Thursday, 27 October 2011

Drink, Drugs and . . . Turnips?

We are on the second leg of our halfterm holiday in Norfolk. Husband's brother recently moved to Norwich which is only an hour from my sister's house, so this second car journey was supposed to be less painful than the first. Husband and I switch on the radio and relax into the gentle humour of Radio 4's "The News Quiz" while Daughter sings softly to something on her iPod and Small Boy kills things on my phone.
We have been driving all of five minutes before Daughter leans forward and pipes up:
"When were you last drunk, Mum?"
I know why she is asking me this. Before we left to go to Auntie C's we made the mistake of allowing the kids to watch an episode of "Blackadder" with us. We ill-advisedly let them choose the episode where Blackadder challenges Lord Melchit to a drinking competition. We had forgotten quite how unsuitable most of the content of that particular episode is for young children. I had thought at the time that there would be repercussions from the scene where Baldrick announces he has "a thingie shaped like a turnip", but it transpires that Daughter has been more impressed by the drunken loutishness.
"I, er - oh, it's been ages," I lie.
"What about you, Dad?" she persists.
Husband glances at me with a wry expression. "Years and years," he lies as well.

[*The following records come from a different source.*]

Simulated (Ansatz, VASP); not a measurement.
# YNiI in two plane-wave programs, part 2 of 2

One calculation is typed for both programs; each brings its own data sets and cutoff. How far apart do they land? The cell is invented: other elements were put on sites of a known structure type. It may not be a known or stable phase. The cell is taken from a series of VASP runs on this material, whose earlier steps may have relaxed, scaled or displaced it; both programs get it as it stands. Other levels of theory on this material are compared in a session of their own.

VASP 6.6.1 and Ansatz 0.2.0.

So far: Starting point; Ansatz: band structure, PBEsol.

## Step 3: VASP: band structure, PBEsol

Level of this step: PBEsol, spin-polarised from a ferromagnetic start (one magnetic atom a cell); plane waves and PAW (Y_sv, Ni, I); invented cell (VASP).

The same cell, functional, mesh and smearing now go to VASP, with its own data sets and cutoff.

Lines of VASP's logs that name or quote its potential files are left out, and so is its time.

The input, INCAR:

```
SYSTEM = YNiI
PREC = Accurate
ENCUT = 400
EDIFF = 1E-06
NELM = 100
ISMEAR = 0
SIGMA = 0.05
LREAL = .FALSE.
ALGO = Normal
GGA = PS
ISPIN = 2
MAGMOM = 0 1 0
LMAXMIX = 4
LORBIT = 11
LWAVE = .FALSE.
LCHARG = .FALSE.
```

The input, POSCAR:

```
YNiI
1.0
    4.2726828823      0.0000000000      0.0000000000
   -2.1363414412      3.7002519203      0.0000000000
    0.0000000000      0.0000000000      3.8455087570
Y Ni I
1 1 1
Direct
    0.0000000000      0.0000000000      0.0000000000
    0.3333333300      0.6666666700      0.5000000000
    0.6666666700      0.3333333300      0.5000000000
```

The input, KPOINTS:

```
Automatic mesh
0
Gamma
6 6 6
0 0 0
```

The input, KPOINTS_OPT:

"So what does it feel like, being drunk?" Small Boy asks.
"Lovely at first," I say, seeing no point in lying about this. After all, what would be the point in pretending that getting drunk was horrible? The kids would only ask why people bother to do it if it's not a nice thing to do.
Husband frowns at me and I realise with panic that this is a topic on which we should probably have agreed our party line first.
"Only at first," he says, with emphasis. "It quickly makes you feel terrible. And you lose control of yourself very fast," he adds, raising his eyebrows at me, as though in warning.
Oh no, I think, my throat going dry. He's going to tell an awful story about me doing something stupid to illustrate the evils of drink.
Then I remember that, at one time in his dim and distant youth, after consuming a few pints, Husband was famous for announcing to a crowded room that he was a sugar cube. I snigger but decide to keep that story in reserve for future use.
"Anyway, you know what Ollie says," exclaims Small Boy.
"No," says Husband warily. "What does Ollie say?"
"Why drink and drive when you can take drugs and FLY!" Small Boy cries, waving his arms around to illustrate the wisdom of his friend's advice.
Daughter roars with laughter and Husband shakes with suppressed giggles.
The youth of today, I think despairingly. In my day we would have been much more interested in jokes about thingies shaped like turnips.